Türkiye and Saudi Arabia have signed two landmark memorandums of understanding that could reshape the geopolitical and economic map of the Middle East — launching a sweeping railway and logistics corridor linking the Gulf to Europe via Syria and Jordan, a route that conspicuously bypasses Israel and directly challenges the America-backed India-Middle East-Europe Economic Corridor, known as IMEC.
The agreements were signed in Riyadh on Tuesday 9 June 20206 by Saudi Minister of Transport and Logistic Services Saleh Al-Jasser and Turkish Minister of Transport and Infrastructure Abdulkadir Uraloglu, following high-level talks between the two governments. The first memorandum covers cooperation in logistics services, including the construction and joint operation of logistics centres, while the second focuses on railway technology, infrastructure, and knowledge sharing.
A Corridor Reborn from History
The vision behind the new corridor is not simply a matter of modern infrastructure planning — it is a deliberate act of historical retrieval. The proposed route runs along the ghost of the Hejaz Railway, originally built by the Ottoman Empire in the early twentieth century to connect Istanbul to the holy cities of Makkah and Madinah. That railway fell largely into disuse after World War I, its iron tracks buried under decades of conflict, shifting borders, and geopolitical fracture.
Now, a century later, its route is being reclaimed. The planned corridor would connect Türkiye existing rail network southward through Syria via Aleppo and Damascus, continue through Jordan down to the Red Sea port of Aqaba, and then enter Saudi Arabia — with Makkah, Madinah, and the futuristic megacity NEOM among the key stations envisioned. In the longer term, Turkish officials have stated an ambition to extend the line all the way to Oman, creating an overland route that bypasses the Strait of Hormuz entirely.
Months in the Making
Tuesday’s bilateral agreements are the culmination of months of diplomatic groundwork. In April 2026, Turkey, Syria, and Jordan signed a trilateral transport memorandum in Amman, agreeing on a plan to rehabilitate cross-border transport infrastructure over the next four to five years. That agreement established the first formal framework for restoring rail and road links badly damaged — or outright destroyed — during more than a decade of conflict in Syria.
Türkiye has already begun translating that agreement into physical action. Turkish authorities have started restoring railway lines near the Syrian border that had been dormant for around fifteen years. Separately, Turkish Transport Minister Uraloglu confirmed that two test freight journeys from Turkey through Iraq to Saudi Arabia had demonstrated that an overland road route was also viable, providing momentum ahead of the Riyadh signing.

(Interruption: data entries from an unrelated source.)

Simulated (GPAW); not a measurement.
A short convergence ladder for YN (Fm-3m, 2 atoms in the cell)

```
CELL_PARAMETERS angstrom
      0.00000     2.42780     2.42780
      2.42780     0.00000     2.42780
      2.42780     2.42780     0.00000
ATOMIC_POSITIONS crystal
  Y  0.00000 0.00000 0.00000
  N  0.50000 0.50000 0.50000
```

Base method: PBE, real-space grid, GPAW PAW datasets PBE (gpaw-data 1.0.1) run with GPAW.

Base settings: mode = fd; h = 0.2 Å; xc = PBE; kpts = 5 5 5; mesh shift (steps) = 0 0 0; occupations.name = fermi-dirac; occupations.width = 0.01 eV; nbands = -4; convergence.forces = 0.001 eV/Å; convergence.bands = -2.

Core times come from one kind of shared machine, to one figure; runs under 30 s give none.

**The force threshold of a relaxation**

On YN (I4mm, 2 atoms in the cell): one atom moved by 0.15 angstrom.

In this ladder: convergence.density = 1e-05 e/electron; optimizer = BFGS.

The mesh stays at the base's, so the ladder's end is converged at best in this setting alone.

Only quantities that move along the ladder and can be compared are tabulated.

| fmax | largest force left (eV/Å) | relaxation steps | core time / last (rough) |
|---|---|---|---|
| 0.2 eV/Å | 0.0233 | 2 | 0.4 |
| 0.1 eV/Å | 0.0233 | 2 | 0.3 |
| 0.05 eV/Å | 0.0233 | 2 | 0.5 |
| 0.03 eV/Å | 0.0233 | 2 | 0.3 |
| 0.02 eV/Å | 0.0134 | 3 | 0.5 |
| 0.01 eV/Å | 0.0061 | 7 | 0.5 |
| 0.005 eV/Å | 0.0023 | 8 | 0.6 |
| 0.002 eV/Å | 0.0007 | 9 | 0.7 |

With Saudi Arabia now officially on board, what began as a trilateral regional framework has grown into a project with intercontinental ambitions — a logistics corridor spanning from southern Europe to the Arabian Peninsula.
Challenging the Chokepoints
The project carries urgent strategic logic beyond its historical symbolism. The Strait of Hormuz — through which a fifth of the world’s oil supply flows — has been blockaded as part of the ongoing US-Iran war, triggering severe disruptions to global shipping. The Red Sea, already battered by Houthi attacks in previous years, remains a volatile transit corridor. In this environment, an overland route that bypasses both chokepoints has moved from an ambitious idea to a pressing strategic need.
Turkish Transport Minister Uraloglu struck an explicitly urgent tone at the signing. “At this sensitive time our region is going through,” he said, “the uninterrupted functioning of trade and the logistics chain has become more critical than ever.” Ankara has not been shy about its broader goal: Turkey aims to position itself as the central transit hub connecting Gulf energy and trade to European markets, a junction where multiple corridors converge.
The Geopolitical Subtext: Bypassing Israel/IMEC

The corridor’s political implications are at least as significant as its infrastructure ambitions. Ankara made no effort to conceal the competitive edge of the project. Turkish officials openly stated that the railway would reduce Israel’s regional influence, and regional commentary has been swift to agree.
supporters described the signing as a “fatal blow to one of Israel’s most strategically significant economic projects” — a reference to IMEC, the corridor announced at the G20 in New Delhi in 2023, which was designed to connect India to Europe via the UAE, Saudi Arabia, Jordan, and Israel’s Haifa port.
IMEC has faced compounding difficulties since its launch. The October 7, 2023 Hamas attacks and Israel’s subsequent military campaign in Gaza effectively froze momentum on the project, which had required Saudi-Israeli normalization as a foundational precondition. A 2026 Washington Institute survey found that 99% of Saudi respondents opposed normalization with Israel, a figure that has made any political progress on IMEC essentially unworkable in the current climate.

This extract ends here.